April 7, 2019: On April 5th in northern Norway, scientists at the Andøya Space Center launched two sounding rockets into an ongoing display of Northern Lights. When they dumped their payloads of chemical powders, the sky went wild with strangely-colored shapes. Frank Olsen photographed squid-like figures dancing over a beach near Andenes, Norway:
“Often canceled and rescheduled, this rocket launch has been planned for a year,” says Olsen. “How lucky we were to be there at the right time.”
The name of the rocket mission is AZURE–short for Auroral Zone Upwelling Rocket Experiment. Its goal is to measure winds and currents in the ionosphere, a electrically-charged layer of the Earth’s atmosphere where auroras appear. Specifically, mission scientist are interested in discovering how auroral energy might percolate down toward Earth to influence the lower atmosphere.
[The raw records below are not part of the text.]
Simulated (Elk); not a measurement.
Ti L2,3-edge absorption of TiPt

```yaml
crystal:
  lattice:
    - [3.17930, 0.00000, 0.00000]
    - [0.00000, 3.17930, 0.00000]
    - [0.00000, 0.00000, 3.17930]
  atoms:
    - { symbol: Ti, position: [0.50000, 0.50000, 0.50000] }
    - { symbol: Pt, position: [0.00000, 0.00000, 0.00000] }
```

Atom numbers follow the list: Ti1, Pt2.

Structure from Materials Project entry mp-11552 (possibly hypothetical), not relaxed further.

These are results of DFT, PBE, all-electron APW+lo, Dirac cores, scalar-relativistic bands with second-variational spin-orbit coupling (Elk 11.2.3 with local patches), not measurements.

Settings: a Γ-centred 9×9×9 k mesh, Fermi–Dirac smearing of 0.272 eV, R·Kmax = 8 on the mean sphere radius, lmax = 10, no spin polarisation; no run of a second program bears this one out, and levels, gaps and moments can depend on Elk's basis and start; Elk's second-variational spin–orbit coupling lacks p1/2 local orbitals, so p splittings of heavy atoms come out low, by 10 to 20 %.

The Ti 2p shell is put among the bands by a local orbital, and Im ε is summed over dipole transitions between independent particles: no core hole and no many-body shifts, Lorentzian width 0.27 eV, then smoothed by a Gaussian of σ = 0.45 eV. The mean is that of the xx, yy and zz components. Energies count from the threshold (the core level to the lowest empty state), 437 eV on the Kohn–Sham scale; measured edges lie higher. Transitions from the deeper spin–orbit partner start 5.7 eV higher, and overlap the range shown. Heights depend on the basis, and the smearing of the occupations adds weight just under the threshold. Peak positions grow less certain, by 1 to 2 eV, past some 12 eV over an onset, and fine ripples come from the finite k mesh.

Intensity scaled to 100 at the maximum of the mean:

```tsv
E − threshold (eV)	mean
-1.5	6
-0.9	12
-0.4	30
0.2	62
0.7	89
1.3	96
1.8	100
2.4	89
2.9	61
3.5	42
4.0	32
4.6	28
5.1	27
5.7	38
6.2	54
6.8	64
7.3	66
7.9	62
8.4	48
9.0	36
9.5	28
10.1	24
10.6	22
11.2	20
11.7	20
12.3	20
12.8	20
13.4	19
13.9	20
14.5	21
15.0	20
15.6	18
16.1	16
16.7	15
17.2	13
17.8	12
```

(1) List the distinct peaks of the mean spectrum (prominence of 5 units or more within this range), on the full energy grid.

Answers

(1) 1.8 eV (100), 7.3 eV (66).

At the Alomar Observatory in northern Norway, space scientist Jason Ahrns used video cameras to track the motions of the clouds:
“I’m one of the scientists working with this launch, so we knew exactly when to expect it,” says Ahrns. “Even so, we were all stunned by how spectacular the display was, as it unfolded.”
The twin rockets deployed two chemical tracers: trimethyl aluminum (TMA) and a barium/strontium mixture. These mixtures create colorful clouds that allow researchers to visually track the flow of neutral and charged particles, respectively. According to NASA, which funded the mission, the chemicals pose no hazard to residents in the region.